Original post made on May 26, 2016

In their quest to rapidly inject housing into the North Bayshore business park, Mountain View City Council members wavered on some incentives for developers, based on new fears that they could be unintentionally unleashing a spree of new office growth.

Read the full story here Web Link posted Thursday, May 26, 2016, 12:16 PM

Comments (4)

Posted by Doug Pearson
a resident of Blossom Valley
on May 26, 2016 at 5:26 pm

Doug Pearson is a registered user.

"John Igoe, Google's real estate director [wants North of Bayshore to have] 10,000 new homes [and] 2 to 3 million additional square feet of office space". Assuming 250 square feet per employee, that new office space would mean 8000 to 12000 new employees. In other words both would probably not make traffic worse, but would not make it better either.

As for 20% affordable housing (2000 units), way more than 2000 affordable housing units are already needed in Mountain View.

Housing cost (whether purchase of single family detached homes or rental apartments) is primarily controlled by supply and demand. The demand for all kinds of housing is much higher than the supply. Of course that means the cost is outrageously high.

How many new housing units does Mountain View need before the supply will be enough higher than the demand to cut the price? I have no clue, but I wish someone who can answer my question would chime in.

I will say this: Mountain View is not an island, entire unto itself. The entire Bay Area, certainly including San Francisco, will have to go on a mind-boggling high-rise apartment building spree to ever solve the housing cost problem.

Why does it have to be high-rise apartment buildings? There is not enough land that does not already have single family detached homes (or other buildings) on it to build that many housing units any other way.

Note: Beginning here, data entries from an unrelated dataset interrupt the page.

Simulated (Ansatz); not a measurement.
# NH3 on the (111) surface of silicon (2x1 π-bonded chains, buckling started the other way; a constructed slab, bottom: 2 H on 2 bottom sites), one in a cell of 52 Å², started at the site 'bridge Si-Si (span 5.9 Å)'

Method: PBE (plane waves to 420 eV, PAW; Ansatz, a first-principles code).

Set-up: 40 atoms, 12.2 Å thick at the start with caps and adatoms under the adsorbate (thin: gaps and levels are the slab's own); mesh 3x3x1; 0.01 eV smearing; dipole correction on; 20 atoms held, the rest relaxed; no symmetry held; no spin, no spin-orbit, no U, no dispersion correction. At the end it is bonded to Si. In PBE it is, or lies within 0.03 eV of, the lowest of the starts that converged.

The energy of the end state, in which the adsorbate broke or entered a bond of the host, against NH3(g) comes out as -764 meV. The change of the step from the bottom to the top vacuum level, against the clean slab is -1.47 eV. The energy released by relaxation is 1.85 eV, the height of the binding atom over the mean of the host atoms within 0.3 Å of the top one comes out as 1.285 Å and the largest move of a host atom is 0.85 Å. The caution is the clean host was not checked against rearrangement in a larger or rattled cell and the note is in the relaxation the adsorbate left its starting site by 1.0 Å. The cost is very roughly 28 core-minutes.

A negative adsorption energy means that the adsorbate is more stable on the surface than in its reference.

And, does anyone think developers are dumb enough to build so many housing units that they can't get high rents?


Posted by Monta Loma
a resident of Monta Loma
on May 26, 2016 at 6:44 pm

There's no Transportation Demand Management plan that would prevent a nightmare of congestion on the three roads into North Bayshore, with 10,000 new units of housing, not to mention the 3.5 million sf of new office space that has already been approved. And now Google wants 2-3 million sf more office space in exchange for some paltry number of "affordable" (but still expensive) apartments?

I wonder if Planning has the integrity to tell the City Council that no TDM program can deliver a workable result for this much development, and if the City Council is smart enough to scale back on their misguided ambitions. We'll see.

@Doug - "And, does anyone think developers are dumb enough to build so many housing units that they can't get high rents?" Well, the developers are not dumb, but a lot of voters certainly were fooled.


Posted by tired driver
a resident of Old Mountain View
on May 27, 2016 at 10:38 pm

I think it would be nice to seriously consider a redesign to the shoreline 101 interchange so that it uses the diamond idea that eliminates all left turns. This should make traffic accomodate much more than now and help developments like this.
See the article in wired magazine.
Web Link


Posted by MV resident
a resident of Bailey Park
on May 28, 2016 at 12:10 am

@Monta Loma: The traffic in MV is mostly flowing in one direction. It goes into NBS in the morning and it leaves NBS in the afternoon. Commuting out of MV is relatively painless.

So no, adding housing to NBS will not create a "nightmare of congestion". Those residents will either work in NBS and create very little traffic, or commute in the opposite direction of the existing traffic. People who currently commute in may even move there. Consider that, if we go ahead with the 3.5 m sqft regardless, the new employees have to live somewhere. How can forcing them to commute in be the better option for traffic management?

10,000 new residences, with no new office, is a good start on our ethical obligations in planning, not misguided ambition. Misguided ambition was approving that 3.5 m sqft to begin with.